Export to
Friday, July 20, 2012 at 10:01am.
Hadoop and Data Science Meetup
Access Notes
Front door on 11th; venues may have access through large garage door on Flanders
Description
This month's meet up will start with discussion of news items related to data science and big data led by William Taylor.
Presentation this month by Temese Szalai.
Title: Asking Questions About Big Data: A Basic How-To For Framing Problems When Working With (Unstructured Text) Data At Scale
Summary: Data is only as valuable as the questions we ask about it. The questions to ask need to be those that yield valuable insights, quantifiable results and whose answers lead to actionable information, i.e., help make a decision or meet the requirements of the people and systems consuming the analysis or output. Identifying good questions to ask and how to proceed with very large data sets is at the very heart of being a data scientist.

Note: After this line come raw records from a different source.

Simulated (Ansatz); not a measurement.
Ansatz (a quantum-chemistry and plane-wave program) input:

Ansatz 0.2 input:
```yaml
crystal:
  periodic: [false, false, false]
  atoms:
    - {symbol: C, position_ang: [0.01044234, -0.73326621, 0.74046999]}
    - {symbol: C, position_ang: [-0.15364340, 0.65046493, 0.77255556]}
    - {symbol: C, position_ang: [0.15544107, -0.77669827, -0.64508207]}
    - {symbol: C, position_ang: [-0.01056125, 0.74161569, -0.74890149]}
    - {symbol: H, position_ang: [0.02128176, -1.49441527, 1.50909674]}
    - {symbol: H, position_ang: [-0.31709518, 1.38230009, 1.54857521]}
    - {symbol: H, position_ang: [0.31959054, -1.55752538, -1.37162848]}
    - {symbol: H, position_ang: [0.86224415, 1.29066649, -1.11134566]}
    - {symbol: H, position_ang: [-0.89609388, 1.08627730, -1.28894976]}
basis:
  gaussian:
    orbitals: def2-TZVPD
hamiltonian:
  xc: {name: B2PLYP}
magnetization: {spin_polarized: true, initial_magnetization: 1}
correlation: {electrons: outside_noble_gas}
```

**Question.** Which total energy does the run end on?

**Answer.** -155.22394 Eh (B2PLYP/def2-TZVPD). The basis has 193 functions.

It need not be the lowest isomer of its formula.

When working with large data sets, especially ones that are unstructured or semi-structured text data, asking questions and getting started is not always easy. In fact, it's sometimes the hardest part. Drawing on her experiences working with text data at scale, Temese will talk about strategies and methodologies for approaching this kind of data when doing initial discovery and analysis. She'll also cover some basic tools and techniques that are available and basic best practices. Although unstructured text data is a focus, the talk should be general enough to apply to analyzing other kinds of data as well.
Speaker Bio: Temese Szalai has worked as an industrial computational linguist/taxonomist for 13 years. Presently, she is the founder of Madarka, which leverages semantic analysis of large unstructured corpora for psychographic consumer segmentation.